Whisky Galore! (1949 film)
Whisky Galore! is a 1949 British comedy film produced by Ealing Studios, starring Basil Radford, Bruce Seton, Joan Greenwood and Gordon Jackson. It was the directorial debut of Alexander Mackendrick; the screenplay was by Compton Mackenzie, an adaptation of his 1947 novel Whisky Galore, and Angus MacPhail. The story—based on a true event, the running aground of the SS Politician—concerns a shipwreck off a fictional Scottish island, the inhabitants of which have run out of whisky because of wartime rationing. The islanders find out the ship is carrying 50,000 cases of whisky, some of which they salvage, against the opposition of the local Customs and Excise men.
It was filmed on the island of Barra; the weather was so poor that the production over-ran its 10-week schedule by five weeks, and the film went £20,000 over budget. Michael Balcon, the head of the studio, was unimpressed by the initial cut of the film, and one of Ealing's directors, Charles Crichton, added footage and re-edited the film before its release. Like other Ealing comedies, Whisky Galore! explores the actions of a small insular group facing and overcoming a more powerful opponent. An unspoken sense of community runs through the film, and the story reflects a time when the British Empire was weakening.
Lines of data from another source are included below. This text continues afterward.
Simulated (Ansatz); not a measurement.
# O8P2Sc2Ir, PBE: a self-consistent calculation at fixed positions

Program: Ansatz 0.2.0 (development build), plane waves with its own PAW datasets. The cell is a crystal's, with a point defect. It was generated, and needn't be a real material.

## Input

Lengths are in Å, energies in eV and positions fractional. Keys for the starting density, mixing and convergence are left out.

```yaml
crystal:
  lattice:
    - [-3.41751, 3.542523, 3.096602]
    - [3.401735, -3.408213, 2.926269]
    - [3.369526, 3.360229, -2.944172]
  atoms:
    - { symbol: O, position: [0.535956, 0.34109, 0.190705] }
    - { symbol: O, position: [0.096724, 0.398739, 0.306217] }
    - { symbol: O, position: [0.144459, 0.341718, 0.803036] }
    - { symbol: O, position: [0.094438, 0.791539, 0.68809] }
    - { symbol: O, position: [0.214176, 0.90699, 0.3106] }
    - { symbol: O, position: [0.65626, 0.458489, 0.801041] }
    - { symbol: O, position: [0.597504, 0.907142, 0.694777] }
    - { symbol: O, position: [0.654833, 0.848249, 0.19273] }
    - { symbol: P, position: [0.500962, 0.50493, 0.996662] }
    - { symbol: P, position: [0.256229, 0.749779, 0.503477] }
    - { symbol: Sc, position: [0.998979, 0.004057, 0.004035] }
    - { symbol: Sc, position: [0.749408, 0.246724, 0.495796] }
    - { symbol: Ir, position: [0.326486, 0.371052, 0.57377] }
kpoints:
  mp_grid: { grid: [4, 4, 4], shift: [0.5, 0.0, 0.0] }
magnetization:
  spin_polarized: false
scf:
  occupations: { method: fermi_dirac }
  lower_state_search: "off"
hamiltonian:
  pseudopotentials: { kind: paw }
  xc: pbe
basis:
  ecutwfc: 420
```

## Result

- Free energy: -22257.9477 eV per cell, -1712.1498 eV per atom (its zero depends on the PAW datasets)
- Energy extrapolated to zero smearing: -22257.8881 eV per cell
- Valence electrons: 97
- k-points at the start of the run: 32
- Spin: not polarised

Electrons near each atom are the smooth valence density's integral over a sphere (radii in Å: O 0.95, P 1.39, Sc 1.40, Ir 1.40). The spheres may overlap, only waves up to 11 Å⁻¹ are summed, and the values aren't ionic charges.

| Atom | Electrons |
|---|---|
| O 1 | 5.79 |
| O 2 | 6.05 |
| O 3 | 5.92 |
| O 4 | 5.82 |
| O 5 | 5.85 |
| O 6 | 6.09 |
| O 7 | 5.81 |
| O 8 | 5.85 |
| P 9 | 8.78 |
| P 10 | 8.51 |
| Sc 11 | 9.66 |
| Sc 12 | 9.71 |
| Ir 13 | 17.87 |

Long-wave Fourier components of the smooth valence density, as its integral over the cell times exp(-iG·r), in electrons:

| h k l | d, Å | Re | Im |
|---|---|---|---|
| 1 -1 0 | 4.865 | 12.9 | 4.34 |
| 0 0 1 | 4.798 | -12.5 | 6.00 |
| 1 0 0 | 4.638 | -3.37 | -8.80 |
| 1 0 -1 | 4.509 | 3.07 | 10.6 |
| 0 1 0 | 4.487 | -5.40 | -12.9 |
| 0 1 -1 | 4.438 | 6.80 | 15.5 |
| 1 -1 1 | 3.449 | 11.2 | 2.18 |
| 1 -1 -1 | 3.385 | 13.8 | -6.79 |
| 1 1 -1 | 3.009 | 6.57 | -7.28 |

Whisky Galore! was well received on release. It came out in the same year as Passport to Pimlico and Kind Hearts and Coronets, leading to 1949 being remembered as one of the peak years of the Ealing comedies. In the US, where Whisky Galore! was renamed Tight Little Island, the film became the first from the studios to achieve box office success. It was followed by a sequel, Rockets Galore! in 1957. Whisky Galore! has since been adapted for the stage, and a remake was released in 2016.
Plot
The inhabitants of the isolated Scottish island of Todday in the Outer Hebrides are largely unaffected by wartime rationing until 1943, when the supply of whisky runs out. As a result, gloom descends on the disconsolate islanders. In the midst of this catastrophe, Sergeant Odd returns on leave from the army to court Peggy, the daughter of the local shopkeeper, Joseph Macroon. Odd had previously assisted with setting up the island's Home Guard unit. Meanwhile, Macroon's other daughter, Catriona, has just become engaged to a meek schoolteacher, George Campbell, although Campbell's stern, domineering mother refuses to give her approval.During a night-time fog, the freighter SS Cabinet Minister runs aground near Todday and begins to sink. Two local inhabitants, the Biffer and Sammy MacCodrun, row out to lend assistance, and learn from its departing crew that the cargo consists of 50,000 cases of whisky. They quickly spread the news.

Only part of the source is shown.